John Spiers, Chief Strategy Officer, Liqid
Resource utilization and the soaring costs surrounding it are a constant push and pull issue for IT Departments. Now with the emergence of AI and machine learning, resource utilization is far more front and center than it has ever been. Managing legacy hardware in a hyperconverged environment just as you always have is not going to cut it, because the people and hardware costs associated with these extremely heavy workloads are tremendous. Intelligent fabrics and composable infrastructure software deliver a solution to the problem that allows IT providers the ability to pool and deploy their hardware resources to adapt to the workload at hand, then re-deploy as required for a balanced system that can address the demands of AI and machine learning.
No Balance for a Broken System
Despite countless hours of upfront resource planning, IT departments find themselves monitoring critical systems for potential performance issues, troubleshooting or reconfiguring systems based on usage patterns, and re-balancing resources to optimize performance and availability. System administrators spend countless hours deploying and configuring physical servers, creating and managing VMs, and mapping and visualizing relationships between physical servers and virtual machines. Over- and under- utilized resources are common and managing more complexity with more people results in expanding IT budgets.
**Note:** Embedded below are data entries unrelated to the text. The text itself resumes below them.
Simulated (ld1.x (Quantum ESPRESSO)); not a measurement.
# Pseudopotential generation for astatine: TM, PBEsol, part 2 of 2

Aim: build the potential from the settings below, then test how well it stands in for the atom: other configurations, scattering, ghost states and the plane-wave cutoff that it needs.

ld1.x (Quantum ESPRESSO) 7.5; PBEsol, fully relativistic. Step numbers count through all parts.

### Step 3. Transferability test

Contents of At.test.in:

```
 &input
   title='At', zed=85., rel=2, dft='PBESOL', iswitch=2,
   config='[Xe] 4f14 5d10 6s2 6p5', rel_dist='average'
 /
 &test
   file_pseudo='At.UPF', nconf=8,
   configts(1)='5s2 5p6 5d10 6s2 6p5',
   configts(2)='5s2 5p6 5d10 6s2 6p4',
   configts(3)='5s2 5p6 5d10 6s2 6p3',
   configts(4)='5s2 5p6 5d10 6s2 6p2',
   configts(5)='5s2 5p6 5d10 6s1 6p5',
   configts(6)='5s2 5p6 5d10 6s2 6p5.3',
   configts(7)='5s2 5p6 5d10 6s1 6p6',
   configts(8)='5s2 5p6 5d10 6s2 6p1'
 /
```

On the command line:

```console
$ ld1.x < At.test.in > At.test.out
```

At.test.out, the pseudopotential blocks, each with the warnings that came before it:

The economics of this legacy IT infrastructure model drives IT leaders to explore public cloud options with the promise of eliminating IT capital equipment purchases, hardware management, and reducing IT administration costs by leveraging the cloud’s inherent capability to dynamically scale resources.
The reality is, IT departments find themselves right back in the same mode: troubleshooting issues and dealing with what feels like a black box, having to manage cloud software policies, limits, and making step adjustments. Costs soar from applications and testbeds that get abandoned and forgotten, along with all the other spun-up but not powered-down services. Reversely, if a cloud service deployed within a company becomes very popular and well-used, it can quickly be over-utilized, leading to gigabytes upon gigabytes of data or activity. When the bill shows up, sticker shock sets in and the IT department quickly shifts into the mode of optimizing cloud resource consumption to lower costs.
AI+ML Hit the Wall of Traditional Architecture
Whether it’s private or public cloud, resource management and planning in a business environment with rapidly growing and variable workloads is always a challenge. There is tremendous potential in having AI+ML learn workload patterns and related requirements for security and performance, and dynamically configure resources on-demand to deliver on these as service level resources. It’s all about having AI and machine learning applications to complete the human tasks typically performed by systems administrators and being more predictive versus reactive to constantly changing requirements.
However, advancements in AI+ML operational models are constrained by the limitations of the underlying physical resources. For example, when a server runs out of memory, it’s difficult to add more memory, and most applications aren’t designed to consume memory for more than one physical server at a time. There is very little an AI algorithm can do to dynamically provision resources when it is roadblocked by the limitations of the resources themselves. The same is true for networking, storage and accelerators.
Clustering technology helps solve these problems, but most applications don’t dynamically scale to take advantage of a scaling cluster of server nodes and applications are typically relegated to the resources in a single physical server. Data can be striped across servers, but network latencies, and resolving reliability and availability issues associated with failing devices becomes complex, and not knowing where your data physically resides can easily become a regulatory compliance nightmare.
Resources Revolutionized: Intelligent Fabrics and Composable Software
For full potential of AI+ML to be achieved in IT, the physical constraints of IT infrastructure must be removed. A good example is allocating GPU resources for AI+ML workloads. A typical standard server is physically constrained and can only accommodate 2 GPUs. If GPU’s are spread out across multiple servers, peer-to-peer computing becomes challenged by network latency and software’s ability to have GPUs communicate with each other across nodes.
With composable infrastructure, a pool of more than aggregated, bare-metal GPUs can be assigned to a single server through software without having to worry about its physical constraints, and peer-to-peer functionality is easily achieved within the pool over a high-speed, low-latency intelligent fabrics. GPU resources can be managed in tandem with NVMe, CPU, NIC, FPGA, and other PCIe-deployed accelerator technologies. Once a task is complete, resources can be reconfigured for a different application. This can be done on-demand and automated through APIs, delivering a more balanced system for AI+ML by taking advantage of all the hardware resources available at hand.
This strategy also allows for disaggregated growth, meaning you add only the hardware you need, when you need it, versus deploying tightly bundled solutions that include resources you don’t need.
The promise of composable infrastructure removes the physical constraints of server silos and enables servers to be built or composed on-the-fly by AI+ML algorithms to meet workload demand. Composable software enables the capability to build servers from pools of memory, storage, accelerators and network devices on demand, enabling AI+ML algorithms to be unconstrained by what hardware is in any given physical server. As composable technology becomes the standard way to deploy infrastructure, AI+ML software becomes resource and environment aware, allowing infrastructure to be intelligently managed with software.